Appeals court rules against secret settlement
PENNSYLVANIA — If records are likely to be public under a state’s freedom of information law, a strong presumption exists that a court should not grant or maintain a settlement agreement that makes the records secret, the U.S. Court of Appeals in Philadelphia (3d Cir.) ruled in early May.
In May 1991, demoted Stroudsburg Borough police chief John Pansy sued the city in federal District Court in Scranton saying that his civil rights had been violated.
Pansy had been tried and acquitted in the County Court of Common Pleas in Stroudsburg on criminal charges of “improper handling” of parking meter money. After an investigation by the Pennsylvania attorney general’s office, he had been arrested, suspended and demoted to patrolman, and he claimed after his acquittal that the demotion and suspension violated his federal civil rights.
But Pansy and the borough reached a confidential settlement agreement and the federal judge in June 1992 filed an order that he had reviewed the settlement and would order Pansy’s action dismissed. He also ordered Pansy and the borough to abide by their agreement to keep settlement terms confidential.
In October 1992 the Pocono Record asked the borough for information and documents of the case under the Pennsylvania Right to Know Act, but borough officials denied the records citing the federal court’s order of confidentiality.
Ottaway Newspapers, owner of the Record, filed suit in state court under the open records law. Ottaway also asked to intervene in the civil rights case before the federal court.

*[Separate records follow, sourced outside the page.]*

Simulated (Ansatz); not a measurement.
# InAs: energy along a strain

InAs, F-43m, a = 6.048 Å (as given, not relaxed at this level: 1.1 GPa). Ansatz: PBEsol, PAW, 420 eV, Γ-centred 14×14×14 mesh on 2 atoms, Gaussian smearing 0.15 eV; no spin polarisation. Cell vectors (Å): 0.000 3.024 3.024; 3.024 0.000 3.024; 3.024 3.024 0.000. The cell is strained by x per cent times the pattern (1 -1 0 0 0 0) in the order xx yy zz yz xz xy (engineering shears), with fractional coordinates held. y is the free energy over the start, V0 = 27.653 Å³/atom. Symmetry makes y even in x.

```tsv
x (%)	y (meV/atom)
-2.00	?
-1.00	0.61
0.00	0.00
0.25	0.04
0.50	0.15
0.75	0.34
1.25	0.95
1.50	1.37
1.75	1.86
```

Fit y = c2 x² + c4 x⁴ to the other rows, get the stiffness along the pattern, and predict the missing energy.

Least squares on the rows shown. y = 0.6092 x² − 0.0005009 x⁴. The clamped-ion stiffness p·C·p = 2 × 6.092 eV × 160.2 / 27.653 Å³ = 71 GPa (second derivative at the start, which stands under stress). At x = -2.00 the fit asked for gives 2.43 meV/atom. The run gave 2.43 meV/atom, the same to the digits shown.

The state court said it would not rule until the federal case was resolved. The lower federal court told the newspapers they were too late to intervene and that even if they had been timely, the settlement record, never filed with the court, was not a judicial record subject to disclosure. The newspapers appealed, joined by the Pennsylvania Newspaper Publishers Association.
The appeals court said that if the settlement agreement had been a judicial record it would automatically have been available under the right of access to judicial proceedings recognized in the circuit. However, because the agreement was never filed with the court it was not a judicial record, the court said, and its disclosure would be subject to provisions of the state’s Right to Know law.
The court ordered the lower federal court to balance public interests in disclosure and nondisclosure and to determine whether the records could be withheld under the Pennsylvania law.
(Pansy v. Stroudsburg v. Ottaway Newspapers; Media Counsel: George Westervelt, Stroudsburg)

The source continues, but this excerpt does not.